The goat which Manoah had hastily fetched, with a grain-offering, was laid upon a rock which served for an altar; and thus it was presented in sacrifice to the Lord. And in the flame of the burnt-offering, the mysterious Visitor vanished – having first brought fire out of the rock to consume the offering, and then ascending and vanishing in the flame! This picture is an illustration of prayer, which is the ascent of the soul to God. Without Christ in our hearts by faith, our prayers are offensive smoke; and yet in Him, they are an acceptable flame. Christ – by His sacrifice of Himself – ascended in the flame of His own offering; for by His own blood, He entered once into the holy place (Heb. 9:12).
The man and his wife were overpowered by this wondrous sight and fell on their faces. Like Gideon, Manoah supposed that he could no longer remain in this world after seeing such a sight. But he certainly had “a help meet for him!” And in this instance, the woman was wiser and more believing than the man. Hear her reasoning in her reply to her alarmed husband: “If the Lord were pleased to kill us, he would not have received a burnt-offering and a meat-offering at our hands, neither would he have showed us all these things!” The reflections of Manoah’s wife showed great faith. And all believers may take encouragement from her words in a cloudy, dark day! God would not have done what He has done for our souls, if He had intended to forsake us and leave us to perish; for His work is perfect, and He will bring His works to perfection (Ps. 138:8; Phil. 1:6). If God intended for us to perish under His wrath, He would not give us such tokens of His favor in His Son!

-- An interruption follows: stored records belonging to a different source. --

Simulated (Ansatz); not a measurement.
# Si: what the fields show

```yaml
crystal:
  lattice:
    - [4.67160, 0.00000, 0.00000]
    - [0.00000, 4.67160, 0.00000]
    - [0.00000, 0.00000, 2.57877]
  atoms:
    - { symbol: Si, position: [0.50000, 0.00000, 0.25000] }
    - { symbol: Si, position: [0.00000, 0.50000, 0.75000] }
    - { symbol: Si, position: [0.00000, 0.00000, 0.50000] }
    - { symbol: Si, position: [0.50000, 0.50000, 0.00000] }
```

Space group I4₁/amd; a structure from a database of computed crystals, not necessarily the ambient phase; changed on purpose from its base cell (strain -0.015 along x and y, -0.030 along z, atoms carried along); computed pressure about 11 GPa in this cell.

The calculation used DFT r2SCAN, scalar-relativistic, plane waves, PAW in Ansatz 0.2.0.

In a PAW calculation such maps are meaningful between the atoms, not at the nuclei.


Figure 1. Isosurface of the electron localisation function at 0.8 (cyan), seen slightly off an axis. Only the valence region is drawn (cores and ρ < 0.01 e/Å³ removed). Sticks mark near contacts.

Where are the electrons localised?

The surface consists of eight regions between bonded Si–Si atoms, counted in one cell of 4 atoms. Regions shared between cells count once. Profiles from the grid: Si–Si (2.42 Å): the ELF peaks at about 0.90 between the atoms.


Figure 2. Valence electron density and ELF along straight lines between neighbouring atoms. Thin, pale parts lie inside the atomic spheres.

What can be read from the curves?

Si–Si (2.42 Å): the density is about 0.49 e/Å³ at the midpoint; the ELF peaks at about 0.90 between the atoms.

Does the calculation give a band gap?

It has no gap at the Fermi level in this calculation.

When the child of promise was born, he was given the name Samson (meaning “sunny”). He was born around 1140 BC, shortly after the Philistines began to exercise their dominion over Israel, which would last for a total of 40 years. The blessing of Jehovah which rested upon his childhood was both a result and a reward of the care with which his parents instructed him in the law of the Lord, and in the special nature of that vow by which he had been separated for life as a witness for the Covenant-God of Israel.
Lord, thank You for sending Jesus to be our Ultimate Deliverer – unlike Samson, who only “began” to break the yoke of bondage. Amen.